Philadelphia has come to be known as the cradle of the B-3 and now we know why. The dynamic trio of Joey DeFrancesco, legendary guitarist and fellow Philadelphian Pat Martino and once again the breakbeat king Idris Muhammad, took things a bit further into time and space as the night really began to open up. Wasting not a moment, the trio took off into a sensational hard bop number as Martino’s opening solo was cooking as always. This group's approach to the music was much more forceful and aggressive as the drumming of Idris took on a heavier shape. DeFrancesco’s soloing peaked at a near deafening zenith, pouring straight from the soul. Taking a moment for reflection, DeFrancesco gave mention of the honor it was for him to be able to play with the people he learned from and how fortunate we all were to join him in this experience. For their second number entitled “These Are Soulful Days,” a tune Martino originally recorded with Don Patterson thirty years ago, the trio brought out the other hot prospect of the evening, tenor saxophonist and multi-reed player James Carter. Similar to the Rhoda Scott quartet, the band brought things down a bit into a more blues-focused frame of mind. Once again, Martino was his classic self, teasing a bit of one his favorites and best recordings “Oleo” (See Pat Martino – Desperado issued on Prestige). The pinstriped James Carter blew a ton on this number, really making the statement that we would be hearing a lot about this cat for years to come. Anchoring the movement, DeFrancesco continued to tear it up as he called on Idris to hit it on the climax along with him in one of the tighter pieces of the entire show. We had traveled from the delta to the moon and we were only halfway.

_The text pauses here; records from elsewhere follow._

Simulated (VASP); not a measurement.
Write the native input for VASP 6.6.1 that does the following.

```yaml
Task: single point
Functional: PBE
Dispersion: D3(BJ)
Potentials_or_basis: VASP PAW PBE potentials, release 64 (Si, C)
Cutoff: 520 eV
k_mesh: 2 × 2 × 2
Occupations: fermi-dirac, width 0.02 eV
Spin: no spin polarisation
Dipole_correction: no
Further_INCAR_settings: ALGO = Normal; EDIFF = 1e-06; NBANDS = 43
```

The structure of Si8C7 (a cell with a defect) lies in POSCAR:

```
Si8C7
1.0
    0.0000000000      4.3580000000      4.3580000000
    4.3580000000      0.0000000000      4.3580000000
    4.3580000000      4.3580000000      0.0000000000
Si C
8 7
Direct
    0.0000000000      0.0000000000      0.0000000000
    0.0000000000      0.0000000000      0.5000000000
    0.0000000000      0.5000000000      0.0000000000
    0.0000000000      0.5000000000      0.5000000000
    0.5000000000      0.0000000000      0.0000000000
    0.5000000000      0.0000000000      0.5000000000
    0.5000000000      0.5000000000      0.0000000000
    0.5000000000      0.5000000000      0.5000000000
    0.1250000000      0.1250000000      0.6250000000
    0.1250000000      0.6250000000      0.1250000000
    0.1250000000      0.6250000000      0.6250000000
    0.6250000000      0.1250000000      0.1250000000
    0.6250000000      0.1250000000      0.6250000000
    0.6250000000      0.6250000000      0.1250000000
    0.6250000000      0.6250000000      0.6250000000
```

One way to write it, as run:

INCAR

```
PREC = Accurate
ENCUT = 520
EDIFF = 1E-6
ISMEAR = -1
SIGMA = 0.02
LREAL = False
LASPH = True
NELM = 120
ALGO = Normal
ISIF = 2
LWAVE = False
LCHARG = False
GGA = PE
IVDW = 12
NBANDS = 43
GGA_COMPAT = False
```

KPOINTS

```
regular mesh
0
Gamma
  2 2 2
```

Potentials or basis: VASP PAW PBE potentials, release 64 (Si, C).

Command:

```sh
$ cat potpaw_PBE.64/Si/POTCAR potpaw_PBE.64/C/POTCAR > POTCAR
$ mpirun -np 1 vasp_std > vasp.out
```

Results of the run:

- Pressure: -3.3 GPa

It was now time to behold one of the most influential and monumental jazz musicians we have come to know. A man who has embraced life and music unlike any other, carrying his words for all ears, giving inspiration and guidance and the man who organized this summit, Dr. Lonnie Smith. He gave a lesson on what one could really do with this organ, get down. With his partner for many, many years Idris Muhammad at side yet again (see Lou Donaldson – Alligator Boogaloo issued on Blue Note Records. Note: before finding Islam, Idris Muhammad was known as Leo Morris) along with guitar legend in the making John Abercrombie, baritone saxophonist Ronnie Cuber and James Carter making his second appearance, the always comedic and lively Dr. souled it out. Playing with the drawbars and getting a few laughs, the band started off in a low, grimy blues fashion with Cuber and Carter trading as Abercrombie complimented with some tastes of his own. Swinging into Stanley Turrentine’s “Minor Chant,” the Dr. sang along with the melody, scatting and growling as his fingers spoke universes in sound. James Carter blew remarkably in the shape of Turrentine. Before the next number, the exuberant Dr. Smith informed the audience that the original title, “Play it Back” would be now be known raucously as “F-U-C-K, Tell Her I’m Here.” Idris immediately dropped into the signature breakbeat funk getting the big Ronnie Cuber to shake something. The Dr. settled in and electrified, pulsating rhythms emanating as the band ended in dissonance, then dropped back in to the breakbeat with such ease.
It had seemed that so far all that all was covered, but this was told to be untrue. Inviting back “the bad young lion” Pat Martino to join him for the first session they had ever played side-by-side, tenors Carter and Person and guitarist Randy Johnston, Dr. Smith introduced the prodigal son of the Philadelphia organ family, the one and only Jimmy McGriff. He may have needed a little assistance to get out on stage but sitting behind that B-3 he was a dancer. Opening this session with Sonny Rollins’ Caribbean classic “St. Thomas,” it was all smiles in Alice Tully Hall; musicians and listeners alike felt the spirit, McGriff’s touch turning hearts to gold. The pair of tenors blew something mean and Randy Johnston once again impressed. Giving it to THE funky drummer, Idris took it out with the ill breaks and brought the groove back with percussive supremacy.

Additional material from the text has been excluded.